Love Actually


LOVE ACTUALLY came out in 2003, and in the years since has become a Christmas fave for many. Costing upwards of $40,000,000, producers and studio initially worried they’d miscued, with a mediocre U.S. gross of $59,696,000 just tagging 49th place. But the total global take moved that up to a whopping $244,932,000, 14th worldwide, signalling acceptance of a winning cast in one of the best written, most satisfying comedies of the year. *


Ten separate stories cross-link a host of engaging characters dealing with the agony & ecstasy of that essential element that, for the vast majority of us, can make the rest of the circus worth the admission price, or at least intermittently bearable. Cast, script and connections all click. One audience-pleaser that could actually stimulate post-viewing frolic.


Directed & written by Richard Curtis, who nailed his first go at the former and added luster to the latter, as he’d been the script wizard behind Four Weddings And A Funeral, Notting Hill and Bridget Jones’ Diary. **


Whenever I get gloomy with the state of the world, I think about the arrivals gate at Heathrow Airport. General opinion’s starting to make out that we live in a world of hatred and greed, but I don’t see that. It seems to me that love is everywhere. Often, it’s not particularly dignified or newsworthy, but it’s always there – fathers and sons, mothers and daughters, husbands and wives, boyfriends, girlfriends, old friends. When the planes hit the Twin Towers, as far as I know, none of the phone calls from the people on board were messages of hate or revenge – they were all messages of love. If you look for it, I’ve got a sneaky feeling you’ll find that love actually is all around.”

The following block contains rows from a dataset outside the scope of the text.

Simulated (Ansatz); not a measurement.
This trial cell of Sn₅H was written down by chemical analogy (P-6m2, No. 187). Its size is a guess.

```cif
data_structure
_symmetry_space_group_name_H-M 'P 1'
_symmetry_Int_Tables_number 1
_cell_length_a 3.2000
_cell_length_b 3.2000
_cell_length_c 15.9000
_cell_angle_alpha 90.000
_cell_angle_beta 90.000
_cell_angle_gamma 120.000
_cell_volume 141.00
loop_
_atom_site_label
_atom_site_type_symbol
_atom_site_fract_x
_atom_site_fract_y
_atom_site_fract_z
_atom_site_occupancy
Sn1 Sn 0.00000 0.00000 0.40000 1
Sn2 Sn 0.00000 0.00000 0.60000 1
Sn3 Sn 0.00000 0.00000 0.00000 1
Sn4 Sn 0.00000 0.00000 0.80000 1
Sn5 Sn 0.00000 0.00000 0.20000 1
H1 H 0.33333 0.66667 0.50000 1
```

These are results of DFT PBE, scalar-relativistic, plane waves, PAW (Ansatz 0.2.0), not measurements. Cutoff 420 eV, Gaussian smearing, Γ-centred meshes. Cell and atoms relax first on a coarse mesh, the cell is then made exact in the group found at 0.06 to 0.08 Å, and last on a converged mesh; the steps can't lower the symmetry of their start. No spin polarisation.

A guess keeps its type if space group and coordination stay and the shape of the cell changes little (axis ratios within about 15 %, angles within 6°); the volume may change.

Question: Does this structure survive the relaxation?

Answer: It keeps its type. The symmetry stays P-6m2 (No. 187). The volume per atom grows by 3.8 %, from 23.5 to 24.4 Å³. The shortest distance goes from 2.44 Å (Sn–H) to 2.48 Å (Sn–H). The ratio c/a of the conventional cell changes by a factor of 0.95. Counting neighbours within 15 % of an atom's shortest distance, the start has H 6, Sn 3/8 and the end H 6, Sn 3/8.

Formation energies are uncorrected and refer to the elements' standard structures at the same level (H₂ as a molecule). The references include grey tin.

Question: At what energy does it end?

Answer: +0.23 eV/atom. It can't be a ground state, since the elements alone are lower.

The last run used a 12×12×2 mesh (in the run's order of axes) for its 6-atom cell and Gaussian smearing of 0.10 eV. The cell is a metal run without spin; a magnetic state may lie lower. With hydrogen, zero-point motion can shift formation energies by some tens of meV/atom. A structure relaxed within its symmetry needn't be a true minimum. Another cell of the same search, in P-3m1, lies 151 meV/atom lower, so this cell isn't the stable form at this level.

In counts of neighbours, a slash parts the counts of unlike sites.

Wonderful cast: Hugh Grant, Liam Neeson, Bill Nighy, Colin Firth, Laura Linney, Emma Thompson, Martine McCutcheon, Heike McKatsch, Andrew Lincoln, Keira Knightley, Kris Marshall, Thomas Sangster, Lúcia Moniz, Gregor Fisher, Martin Freeman, Joanna Page, Billy Bob Thornton, Rodrigo Santoro, Chiwetel Ejiofor, Rowan Atkinson, January Jones, and spot-on cameos from Denise Richards and Claudia Schiffer. Excellent soundtrack of pop tunes. 136 savory minutes.


* Most of 2003’s rather paltry selection of comedies were lackluster, but the sharp ones that have held their edge include The Station Agent, School Of Rock, Under The Tuscan Sun, Lost In Translation and A Mighty Wind.

** Richard Curtis: “If you write a story about a soldier going AWOL and kidnapping a pregnant woman and finally shooting her in the head, it’s called searingly realistic, even though it’s never happened in the history of mankind. Whereas if you write about two people falling in love, which happens about a million times a day all over the world, for some reason or another, you’re accused of writing something unrealistic and sentimental.”